Then we moved. I feel/felt I was basically free from my serious illness, to a point they were manageable. But also now I had/have to be even more responsible for everything. I became responsible for AJ - for his health, his safety, his interests, etc, then for the pets, for the household budget - and the spending, for the house itself, for the maintaining of things.. etc. There is no space or time for hopes, dreams or goals. They are all now wrapped up in my responsibilities for not only myself, but everything else. I can see being scared growing in there - what happens if I am not here? Or if I get very ill? Or if I get hurt? AJ can manage some stuff but not everything - and that's my 'fault'. I put him out of his safety - the condo/city - and placed him in a house/town and with pets. Safety is paramount for my self because of my responsibilities.
A friend mentioned a while ago that I was .... fragile. She was talking about my health. That I had to be careful. I thought about fragile. My health issues are a major concern for me but I never thought they made me fragile. And emotionally, I'm not fragile. Tho to be fair - I get why she used that word. She was looking for a word at the time, couldn't figure out one, and came up with fragile. Funny thing is, personally I'm a lot more stubborn and strong then I am fragile.

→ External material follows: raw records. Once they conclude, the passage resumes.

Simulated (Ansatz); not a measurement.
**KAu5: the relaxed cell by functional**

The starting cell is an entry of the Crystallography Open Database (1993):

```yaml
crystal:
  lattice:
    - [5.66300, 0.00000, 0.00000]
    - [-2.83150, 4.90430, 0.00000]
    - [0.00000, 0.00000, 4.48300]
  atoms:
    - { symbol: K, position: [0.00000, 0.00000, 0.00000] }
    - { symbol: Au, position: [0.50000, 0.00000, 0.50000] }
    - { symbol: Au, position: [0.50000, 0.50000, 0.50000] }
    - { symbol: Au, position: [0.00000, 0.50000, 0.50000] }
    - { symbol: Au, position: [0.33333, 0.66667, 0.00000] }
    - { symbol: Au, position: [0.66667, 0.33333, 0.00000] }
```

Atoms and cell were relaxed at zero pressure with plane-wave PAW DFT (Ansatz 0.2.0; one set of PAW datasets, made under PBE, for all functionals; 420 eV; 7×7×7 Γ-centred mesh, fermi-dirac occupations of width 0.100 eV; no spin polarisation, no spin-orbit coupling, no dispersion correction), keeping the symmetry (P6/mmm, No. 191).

As much as I do my best - I just can't seem to be that person who gets lucky - who goes into the grocery store and finds all the deals, walking out with a buggy of foods for a whole month and only spent $50. Or the one who fits into the same clothes yearly, or the one who walks into Value Village double days and comes out with a huge wardrobe to last another 10 yrs, most of it new for just a price of $25.
Do I just then accept who I am / as I am and live with it? Improving where I can as I go along? And let go of the dream of 'change' as change is just life moving forward?
Hopes, dreams, and goals - I don't think there's room in me for those anymore. Especially as any that I might come up with involve money. Something I / we can't gamble on spending just because it's a goal or dream. So I just shove those thoughts and ideas back down and get them to go away. And really.... what hopes, dreams and goals do I even have anymore? Most of what I have longed for I have. What's left?